Every so often, though, you will stumble across a book that changes that. The universe gifts you a book the reading of which becomes more important than anything else you could be doing at that moment. This is something different to the typical page-turner that through its suspense or intrigue hooks your curiosity so severely that you're reluctant to wait for the next episode. This is a reality that snares you so completely that for a few hours, it's the rest of the world that is shelved.
Such a book is Call of the Undertow.
I'd committed to prioritising a different read, but serendipity had this one arrive on my doorstep first and have it do so when I was between books. Well, I'll just read the first chapter or so – and then come back to it. It didn't work out that way. I'd have read it in a sitting if I didn't need to sleep or have a day-job. So it took two sittings, two missed dinners, and a slew of unattended intentions.
Maggie Thame is a cartographer. She has left a life in Oxford, swapped the city for a lonely cottage outside a tiny village in the far north of Scotland, swapped a boss for a commissioning editor. She still needs to work, but clearly she also needs to be away from people. Her sister thinks she's mad. Her best friend was more polite. As for her ex-husband: he knows. No-one actively tried to stop her. Gentle persuasion foundered on the obvious fact that time alone was not working, so she was allowed to run away.

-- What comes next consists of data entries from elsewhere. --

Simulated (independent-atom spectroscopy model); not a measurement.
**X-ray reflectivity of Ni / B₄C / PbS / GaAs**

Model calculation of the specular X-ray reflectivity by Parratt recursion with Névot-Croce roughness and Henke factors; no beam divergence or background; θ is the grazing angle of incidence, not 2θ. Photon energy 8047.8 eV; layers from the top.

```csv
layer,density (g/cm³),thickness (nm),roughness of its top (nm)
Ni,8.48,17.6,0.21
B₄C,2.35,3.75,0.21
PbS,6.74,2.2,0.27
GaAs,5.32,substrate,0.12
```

About a month after she arrives, a snowman appears in her garden. Rolled tracks show where the snow has been scooped, but there are no footprints to give away the sculptor. Remoteness gets to even those who deliberately seek it out, and Maggie is unnerved by the event.
But it provokes a passing conversation with her landlady… the first step into the community.
Winter starts to give way to Spring and the explorer side of our recluse takes over. As she starts to expand her walks to wider circles from her cottage she comes into contact with more and more of the locals. One of these passing encounters hoodwinks her into giving a talk about her work at the local primary school. Primary 5 are meeting their local studies requirement through a local map-making project. Maggie is soon universally known as the map lady, though no-one knows, nor would understand, that her current project has nothing to do with local contours and everything to do with population change in Lagos.
One child in particular, a strange, lonesome, long-haired creature called Trothan seems to have a gift for the art. Art. His map-making is much more art than science, but none the less accurate as a result. Maggie is intrigued and against her better judgement a strong friendship grows up between them.
As the blurb tells you Cracknell explores themes of motherhood, guilt, myth and the elemental forces of nature but it is the last of those that will keep you reading and reading.
Trothan is a mysterious child with a hidden background, and we only slowly discover the tragedy that Maggie struggles to accept, but it was the haunting descriptions of hard lives lived on far-flung corner, this peninsular that is almost an island, with nothing between it and the Arctic, that kept me entranced.
In such places the myths are still very much present, but they crash like storm-surf against the modern realities of fishing quotas and sand-theft. The lyrical beauty of the wild remote coast is allowed to spin its web, until it splinters against attacking terns who'll not allow human risk to their nests, or a seal corpse rotting and foul-smelling on the beach.
Call of the Undertow is a book in which very little happens. The key events have happened before its start and we're left to wonder about what will follow its end. In between we have six months of two very different people seeking something… in a community that looks on with a strange mixture of concern and disinterest… hiding, and seeking, and the drawing of maps.
What will draw you in and hold you there is the place itself. If you've ever been up to Dunnett Head, or even to the coastal reaches north of Wick, and heard the seals crying from the sandbanks, if you've seen the history-wracked remains of Helmsdale and the echoes of the past that haunt the empty places and forgotten villages of the north, then this is the book to make you want to go back. If you haven't, no travel guide could entice you as much as this tale of a search for redemption.
Highly recommended.
For some of the background to Cracknell's location, you might enjoy Breaking the Spell: Stories of Magic and Mystery from Scotland by Lari Don and Cate James. For more lyrical descriptions of life in the north, even further north, I'd recommend Tove Jannson and he True Deceiver would be no bad place to start.